The rants and raves of a teenage cinephile who is just a little bit obsessed with Catherine O'Hara and Hayao Miyazaki.

Monday, March 28, 2011

"Midnight in Paris" Trailer

Hm. Strangely, I was much more excited about this movie before watching this trailer (which is kind of the opposite of the point of a trailer, right?). It seems like Woody is rehashing the same old stuff he's been doing for the past few years and unfortunately the repetitiveness is starting to get tiresome. However, I'm still definitely willing to give it the benefit of the doubt, with the amazing cast that it boasts. The trailer does, at least, give us some insight to that aspect of the movie - Rachel McAdams looks like she's going to be a blast, Marion Cotillard is looking as stunning as ever, and hey there Mimi "my teeth are bleeding" Kennedy, good to see you!

Anyway, though I'm not as enthusiastic about the movie as I was about ten minutes ago, I'm still going to be seeing it for sure. How about you all? Thoughts or reactions on the trailer? Speak up below!

Monday, March 21, 2011

Waste Land (2010)

The most wonderful thing about this Oscar-nominated documentary is its unapologetic simplicity. Without a word of narration, a single fancy graphic, or any flashy editing techniques, Lucy Walker's "Waste Land" allows its fascinating subject (artist Vik Muniz's project to create recyclable materials into art in the world's largest landfill, Jardim Gramacho) to speak for itself, which it does with remarkable intensity and integrity. The "pickers" that are interviewed are all so unique and interesting, each one with a different personality and story. The editing is subtle but marvelous, giving just enough spotlight to the stark images of the landfill, but also juxtaposing the beauty of the people and of Muniz's art. Sure, most of why this film succeeds is Muniz's project itself, but the film's simplicity allows the amazing story to truly shine. It may not be as wildly engrossing as "Exit Through the Gift Shop" or as factually important as "Inside Job", but "Waste Land" is still a beautiful and moving piece of documentary filmmaking that is certainly worth seeing.


Tuesday, March 15, 2011

Rango (2011)

With Pixar releasing the rather unpromising "Cars 2" later this year it seems necessary to keep an eye on the rest of the animated crop. Having not yet seen a new movie this year yet, I couldn't wait to start everything off with "Rango", which looked extremely promising and was being critically lauded. Unfortunately, though "Rango" had quite a lot going for it, it ended up being an overall disappointment.

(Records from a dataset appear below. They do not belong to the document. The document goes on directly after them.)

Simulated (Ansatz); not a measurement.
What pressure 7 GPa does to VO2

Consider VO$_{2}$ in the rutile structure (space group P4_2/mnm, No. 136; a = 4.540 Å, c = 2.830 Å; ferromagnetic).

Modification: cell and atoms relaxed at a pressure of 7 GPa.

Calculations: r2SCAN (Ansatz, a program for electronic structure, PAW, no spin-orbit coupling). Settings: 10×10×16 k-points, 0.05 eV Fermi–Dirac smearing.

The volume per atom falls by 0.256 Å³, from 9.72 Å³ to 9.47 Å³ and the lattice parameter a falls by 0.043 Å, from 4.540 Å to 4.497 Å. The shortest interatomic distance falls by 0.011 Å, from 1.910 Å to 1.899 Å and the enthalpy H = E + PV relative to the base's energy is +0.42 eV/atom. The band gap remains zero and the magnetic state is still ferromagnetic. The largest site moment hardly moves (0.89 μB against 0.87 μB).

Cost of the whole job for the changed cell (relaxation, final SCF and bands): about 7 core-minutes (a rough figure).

The film tells the story of an unnamed pet chameleon (voiced, of course, by Johnny Depp) with a propensity for the theater, who becomes stranded in the desert after his owners nearly get into a car accident. The chameleon soon finds himself in the drought-ridden city of Dirt, where he meets the sassy lizard Beans (Isla Fisher), and the rest of the town's rodent and reptile inhabitants, all of whom are struggling due to the drought. Seizing an opportunity, the chameleon takes on the name of Rango and becomes the sheriff of the town, where he soon discovers that the town's mayor has an evil plot that is keeping the town dry.

Visually, "Rango" is really quite stunning. Besides the fact that the animation is realistic to a fault, the film's "cinematography" is really fantastic - the design of each shot is full of gorgeous lighting and coloring, while the camera's own movements are some of the most advanced and interesting out I've seen in a CGI animated film (and that does include "Avatar". heh). It comes as no surprise that Roger Deakins was the visual consultant - his cinematographic brilliance really shows. Soundwise the film succeeds as well. Johnny Depp's voice is pretty much perfect for the role and the score was great as well (for Hans Zimmer, anyway. heh heh).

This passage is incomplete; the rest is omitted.